Senior Tories from William Hague to Jeremy Hunt have since expressed their horror at this latest bungled display from a man they have continued to back throughout myriad similar crises and blunders in the firm belief that the British voting public will never tire of precisely this brand of buffoonery - the perpetually ruffled hair, the sub-Wodehouse turns of phrase, the zipline pratfalls - no matter how dire the state of the nation.

Remaining rather more dignified throughout this latest episode was, of course, Peppa Pig herself, a beloved figure to toddlers across the UK and around the world, her eponymous programme broadcast everywhere from Portugal to Taiwan.

She is also, importantly, a heroine to frazzled parents everywhere, who are only too happy to fire up Netflix and surrender their phones into grasping, greasy fingers to avert a raging tantrum in Pizza Express.

Peppa was created by animators Neville Astley and Mark Baker and first aired on Channel 5 on 31 May 2004 (she was never offered to the BBC, as the PM falsely claimed in his CBI speech), going on to become nothing short of a cultural phenomenon, akin to such classics of British animation as The Magic Roundabout, Paddington or Wallace and Gromit.
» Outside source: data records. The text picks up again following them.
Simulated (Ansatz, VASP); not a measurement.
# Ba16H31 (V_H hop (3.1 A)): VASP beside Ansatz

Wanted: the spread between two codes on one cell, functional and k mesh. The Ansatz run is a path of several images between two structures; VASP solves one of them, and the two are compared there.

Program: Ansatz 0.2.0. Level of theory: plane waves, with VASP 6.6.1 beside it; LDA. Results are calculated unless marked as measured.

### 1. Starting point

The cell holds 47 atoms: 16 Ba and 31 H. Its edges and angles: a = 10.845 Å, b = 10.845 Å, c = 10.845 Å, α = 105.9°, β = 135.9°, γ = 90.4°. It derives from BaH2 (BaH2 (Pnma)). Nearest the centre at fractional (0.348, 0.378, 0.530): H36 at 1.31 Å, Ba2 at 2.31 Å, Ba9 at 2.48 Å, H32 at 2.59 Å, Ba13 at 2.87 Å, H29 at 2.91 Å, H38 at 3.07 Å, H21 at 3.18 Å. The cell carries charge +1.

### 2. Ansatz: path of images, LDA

Her show is now into its Sopranos-rivalling seventh season, with no fewer than 329 five-minute episodes in the can and a range of books, albums, video games and live events on the go, each building on the wholesome adventures of Peppa, her brother George, Daddy Pig and their extended animal family as they traverse a bright 2D world of blue skies and lush green grass.

That show’s genial nature has not stopped it falling victim to culture wars narratives among absurd adults, however.

Peppa Pig has been criticised for its characters’ setting a poor example to children by failing to wear seatbelts and bicycle helmets, accused of pushing “a weird feminist line” by one attention-seeking Australian newspaper columnist and even attacked by former Liberal Democrat health minister Norman Lamb for failing to incorporate an openly gay character.

Bizarrely, Peppa herself has also become an ironic cult figure on Chinese social media, used to satirise corruption among the wealthier classes.

But worst of all for Mr Johnson, Peppa Pig, whom he insulted as resembling a “Picasso-like hairdyer”, is a Labour supporter, having nailed her colours to the mast early when she backed Gordon Brown’s Sure Start initiative ahead of the 2010 general election.

“Crumbs!” to quote the prime minister.